Some artists create everyday like clockwork. They take their canvas and easel and go to a mountain top or a cliff and paint for hours on end until they have a masterpiece or hurl their canvas over the cliff like Cezanne in a fit of frustration. I am not that kind of artist. I have never been that kind of artist and yet my whole life I have been Liza the artist. I was the girl in high school who spent countless hours in the art room listening to Depeche Mode on her headphones shading and mixing colors. I attended art school, have a B.F.A. in painting, and went onto a successful career as art teacher in the public schools. I created my own art and displayed it in galleries in my spare time. Then one day in October of 2013 I got the call that ended my artistic career: I was finally pregnant. I had tried for several years to create what would become one of my two greatest masterpieces, not knowing that this news would make me completely redefine myself.

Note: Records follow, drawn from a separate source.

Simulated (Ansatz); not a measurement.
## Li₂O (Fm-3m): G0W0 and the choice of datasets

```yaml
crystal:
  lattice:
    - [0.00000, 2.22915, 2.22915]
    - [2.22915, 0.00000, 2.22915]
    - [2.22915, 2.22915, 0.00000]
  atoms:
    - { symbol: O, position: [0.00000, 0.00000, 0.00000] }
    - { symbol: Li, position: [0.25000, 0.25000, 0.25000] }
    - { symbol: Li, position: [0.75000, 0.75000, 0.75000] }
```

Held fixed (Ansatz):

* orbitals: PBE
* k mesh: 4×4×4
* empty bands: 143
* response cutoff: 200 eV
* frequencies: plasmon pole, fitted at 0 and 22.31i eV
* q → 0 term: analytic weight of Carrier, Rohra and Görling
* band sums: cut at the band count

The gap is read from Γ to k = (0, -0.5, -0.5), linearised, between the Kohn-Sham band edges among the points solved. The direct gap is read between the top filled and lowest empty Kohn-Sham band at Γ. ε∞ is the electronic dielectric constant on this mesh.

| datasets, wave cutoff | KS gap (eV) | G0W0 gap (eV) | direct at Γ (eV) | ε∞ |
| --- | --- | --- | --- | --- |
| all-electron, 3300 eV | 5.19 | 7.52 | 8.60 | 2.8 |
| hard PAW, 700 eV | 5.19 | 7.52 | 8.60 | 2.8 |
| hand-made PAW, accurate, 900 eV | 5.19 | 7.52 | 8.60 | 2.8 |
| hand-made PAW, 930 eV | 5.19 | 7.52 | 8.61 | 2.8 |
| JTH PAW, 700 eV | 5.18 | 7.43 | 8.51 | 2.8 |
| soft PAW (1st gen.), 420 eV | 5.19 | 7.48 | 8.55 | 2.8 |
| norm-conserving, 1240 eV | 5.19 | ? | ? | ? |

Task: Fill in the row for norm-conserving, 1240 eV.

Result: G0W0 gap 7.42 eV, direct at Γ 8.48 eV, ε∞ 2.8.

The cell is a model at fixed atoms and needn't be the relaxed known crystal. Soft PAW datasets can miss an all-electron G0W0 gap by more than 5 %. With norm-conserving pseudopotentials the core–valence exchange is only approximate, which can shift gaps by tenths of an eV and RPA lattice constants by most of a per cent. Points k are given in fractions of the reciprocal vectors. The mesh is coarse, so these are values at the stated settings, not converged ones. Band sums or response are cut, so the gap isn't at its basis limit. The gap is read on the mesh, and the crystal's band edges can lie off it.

Maybe you’re reading this saying I shouldn’t have to give up my artistic pursuits to be a mom. You’re right. There are plenty of people who have babies and manage with a helpful family member, daycare, or sleep schedules to continue their interests. I have fully committed myself to being a mom and put this part of myself on the back burner. My practice as an artist has ebbed and flowed throughout my life. Three summers ago before my pregnancy I was creating art everyday, and now nothing since. The blog is filling the creative void to express what art left behind. I do miss it, but not terribly because I know one day it will consume my life again.
Thank you for sharing your love for art! I can see that you truly have a passion for it. I wholeheartedly agree that being a mom, it is very hard to juggle and balance everything. It is possible, but it is tough and sometimes we stretch ourselves so thin. Good thing that when you are truly passionate about something, it will always be there for us to come back to 😉
Blogging is my creative void filler as well 🙂 I’m sure you’ll be creaing art again eventually. Maybe with your child next time.
I would love that! Are used to have an art studio in my house and I always pictured my kid sitting next to me coloring hi painting. Now it’s a toy room.
Thank you for sharing. I hope that one day you do go back to creating art. As moms sometimes we lose parts of ourselves that we need to reclaim eventually.
Yeah. I know I will one day. Right now though my focus is the boys. I’m lucky that I have such a great group of friends who support me by attending the playgroup.